MySQL Partitions with Partition limit

MySQLpartitioningperconaperformancequery-performance

I have a partitioned table on the basis of the Primary key having 1.5 Billion rows in it. But when I check the .ibd files only 80 ibd show in GB's whereas 120ibd shows 1MB file. I would like to know how does the distribution work when I limit Partition with PARTITIONS 200. My structure is as below. Given that id & checksum both are unique all the time.

CREATE TABLE `mapping` (
  `id` varchar(50) NOT NULL DEFAULT '',
  `sha_checksum` varchar(50) NOT NULL DEFAULT '',
  `path_id` varchar(90) DEFAULT NULL,
  `file_id` varchar(35) DEFAULT NULL,
  `server_id` CHAR(6) DEFAULT NULL,
  PRIMARY KEY (`id`,`sha_checksum`)
) ENGINE=InnoDB 
/*!50100 PARTITION BY KEY (id,sha_checksum)
PARTITIONS 200 */

Please help me to understand where I am wrong.

Best Answer

Rather than trying to explain why most of the partitions seem empty, let me argue against that flavor of PARTITIONing.

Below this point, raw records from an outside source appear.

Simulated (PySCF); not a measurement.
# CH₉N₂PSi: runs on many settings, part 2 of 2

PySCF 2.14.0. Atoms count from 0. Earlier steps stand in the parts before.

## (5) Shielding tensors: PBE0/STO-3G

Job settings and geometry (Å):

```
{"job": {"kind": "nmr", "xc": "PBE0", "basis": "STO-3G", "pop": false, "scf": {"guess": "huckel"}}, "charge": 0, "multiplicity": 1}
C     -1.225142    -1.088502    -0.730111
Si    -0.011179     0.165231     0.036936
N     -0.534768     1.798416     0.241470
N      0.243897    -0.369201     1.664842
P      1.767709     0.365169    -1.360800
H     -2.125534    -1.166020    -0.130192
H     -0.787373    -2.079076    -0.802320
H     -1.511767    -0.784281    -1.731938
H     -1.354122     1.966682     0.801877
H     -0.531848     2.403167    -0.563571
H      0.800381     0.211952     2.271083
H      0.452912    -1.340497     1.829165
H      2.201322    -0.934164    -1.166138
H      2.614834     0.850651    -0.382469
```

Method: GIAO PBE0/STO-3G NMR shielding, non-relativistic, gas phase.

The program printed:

To put it bluntly, PK & BY KEY(id, sha1) gains no performance, nor any other benefit that I can imagine.

Note that to get "partition pruning", you have to specify both the id and the sha_checksum. Performance will be essentially the same as having a non-partitioned table with the same PRIMARY KEY.

Since the records are randomly scattered around, I can think of no use for "transportable tablespaces".

What version of MySQL are you using?

What character set are you using? (I'm thinking of space considerations, especially for the CHAR column.)

Please describe id and the application; I can help you devise a better PARTITION scheme, or continue to argue against it.

Another thing to note: More than about 50 partitions slows things down for a variety of reasons, one of which is that all partitions are opened when an INSERT occurs. (Very new versions have 'fixed' this failure to 'prune'.)